E-cigs are bad news for some states’ tobacco bond payments

Tom Kim vapes an e-cig in New York City. Andrew Burton/Getty Images

UPDATE 12:16 p.m.: John Pollard with Minnesota Management and Budget wrote to us to clarify the situation in Minnesota. “The tobacco bonds were refinanced with state general fund appropriation bonds in 2012 which delinked the tobacco revenues from the repayment of the bonds. The state no longer has tobacco bonds outstanding.” The Reuters article we referenced dealt with the national picture. Thanks, John…

When Minnesota sold $757 million of tobacco bonds three years ago to raise money to help balance the state budget, critics worried that the move could cost the state big money in the long run.

As MPR News reporter Madeleine Baran explained in 2011:

One potential problem: If cigarette sales continue to decline, Minnesota could receive less money each year from the tobacco settlement. Inflation and industry profits could also make the number go up or down. That’s one reason it’s difficult to estimate what the proposal could cost the state down the road.
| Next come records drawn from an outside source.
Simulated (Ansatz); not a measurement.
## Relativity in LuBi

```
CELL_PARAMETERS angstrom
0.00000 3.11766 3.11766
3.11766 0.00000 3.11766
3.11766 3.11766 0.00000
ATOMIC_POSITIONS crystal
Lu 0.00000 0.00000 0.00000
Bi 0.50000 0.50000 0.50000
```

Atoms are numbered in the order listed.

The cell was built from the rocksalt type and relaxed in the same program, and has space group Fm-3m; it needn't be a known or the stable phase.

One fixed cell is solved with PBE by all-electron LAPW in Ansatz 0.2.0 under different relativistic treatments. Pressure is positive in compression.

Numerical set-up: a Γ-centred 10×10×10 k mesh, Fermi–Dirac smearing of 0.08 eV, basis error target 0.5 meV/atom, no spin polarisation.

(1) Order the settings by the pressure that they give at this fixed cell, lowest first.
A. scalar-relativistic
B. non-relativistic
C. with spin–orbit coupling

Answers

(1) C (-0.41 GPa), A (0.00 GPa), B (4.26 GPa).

Now, a report from the Reuters news agency identifies a new element of uncertainty: electronic cigarettes. Robin Respaut writes:

The rapid growth of electronic cigarette sales poses a rising but under-appreciated risk to holders of as much as $96 billion of bonds tied to payments tobacco companies make to U.S. states from a sweeping legal settlement in 1998.

Payments from tobacco companies go down as cigarette sales decline. The article points out that electronic cigarettes aren’t counted as cigarette sales under that Master Settlement Agreement with the states.